KEP-4566: MinReplicas per VPA object

Summary
Motivation
- Goals
- Non-Goals
Proposal
Design Details
- Test Plan
Implementation History
Alternatives
- Existing Behaviour
- Reuse Cluster Autoscaler Annotations

Summary

The default behaviour of VPA Updater is to allow Pod eviction only if there are at least 2 live replicas, in order to avoid temporary total unavailability of a workload under VPA in Auto mode. This can be changed globally with --min-replicas flag. However, such a change might be deemed dangerous in a centrally-managed multi-tenant cluster.

This proposal addresses the problem by allowing to specify per VPA object a minimum number of replicas required to start Pod eviction (thus active VPA actuation). This allows to keep the current relatively safe default and override it explicitly only where needed.

Motivation

The motivation behind the change is due to VPA users needing the configuration option in managed environments to allow for eviction of a single replica, see issue #3986 or issue #1828.

Goals

Main: allow workload owner to use VPA in Auto/Recreate mode on a single-replica workloads,
Secondary: allow workload owner to specify a higher number of replicas required to be kept alive. Note that this can also be achieved with PDB.

Non-Goals

Create any advanced form of policy around VPA-introduced disruption.

Proposal

The proposal is to add minReplicas field under VPA spec.updatePolicy and alter VPA Updater behaviour so it respects the new field:

if the field is set, use its value instead of the global --min-replicas flag, only for this particular VPA object,
if the field is not set, use the global --min-replicas flag, keeping backward compatibility.

The field is ignored by other VPA components (Recommender, Admission Controller).

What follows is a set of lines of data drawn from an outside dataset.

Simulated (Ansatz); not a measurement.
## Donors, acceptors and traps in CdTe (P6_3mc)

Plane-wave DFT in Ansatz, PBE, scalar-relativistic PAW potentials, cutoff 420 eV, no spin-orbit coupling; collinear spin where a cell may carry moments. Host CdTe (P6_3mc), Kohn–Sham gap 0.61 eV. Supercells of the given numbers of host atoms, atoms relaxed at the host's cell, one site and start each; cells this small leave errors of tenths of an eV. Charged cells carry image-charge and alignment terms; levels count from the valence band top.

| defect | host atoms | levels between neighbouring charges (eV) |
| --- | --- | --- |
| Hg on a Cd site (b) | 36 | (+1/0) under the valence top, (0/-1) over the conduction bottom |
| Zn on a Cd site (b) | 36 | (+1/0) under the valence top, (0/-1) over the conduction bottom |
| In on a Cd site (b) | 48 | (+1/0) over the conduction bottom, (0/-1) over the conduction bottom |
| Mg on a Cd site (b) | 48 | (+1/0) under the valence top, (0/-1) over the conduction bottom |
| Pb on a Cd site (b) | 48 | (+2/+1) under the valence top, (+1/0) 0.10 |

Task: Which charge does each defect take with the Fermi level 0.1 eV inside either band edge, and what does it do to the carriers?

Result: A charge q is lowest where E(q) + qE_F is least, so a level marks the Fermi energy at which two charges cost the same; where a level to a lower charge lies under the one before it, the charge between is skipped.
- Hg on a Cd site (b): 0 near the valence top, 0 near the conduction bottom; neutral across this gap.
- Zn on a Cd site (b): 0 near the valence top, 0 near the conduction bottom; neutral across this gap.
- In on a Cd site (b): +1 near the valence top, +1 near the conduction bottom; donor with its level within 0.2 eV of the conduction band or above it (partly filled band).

Since the change is backward-compatible the suggestion is to simply extend v1 version of VPA API, avoiding the hassle of introducing a new API version.

Design Details

Suggested implementation is present in PR 4560.

Test Plan

Add automated E2E tests that update VPA objects, altering the value of spec.updatePolicy.minReplicas flag and verifying that the behaviour of VPA Updater changes accordingly.

Implementation History

2021-12-28: initial version

Alternatives

Existing Behaviour

The only existing alternative to achieve the behaviour allowed by the proposed change is to set global --min-replicas flag to 1 and use Pod Disruption Budget to protect single-replica workloads from being disrupted, if needed.

While this allows for the cluster to end up with a very similar (if not identical) behaviour, it changes the default behaviour to an unsafe one. As a result this alternative requires a cluster-wide coordination - PDBs might not be configured for all workloads needing protection. This might be hard to achieve in multitenant environments.

Also the flag might not be accessible in managed environments (for example GKE).

Reuse Cluster Autoscaler Annotations

An alternative suggested in issue #3986 was to reuse Cluster Autoscaler annotation cluster-autoscaler.kubernetes.io/safe-to-evict.

While it's not clear if there are use cases when one would like to allow VPA or CA to evict Pods but disallow it for the other controller, coupling them this way seems dangerous.

Of course VPA could introduce its own annotation to express the same but it seems much more elegant to keep the information in the API object (a solution not possible for CA due to lack of such an object) instead of effectively spreading the API between VPA objects and Pod annotations.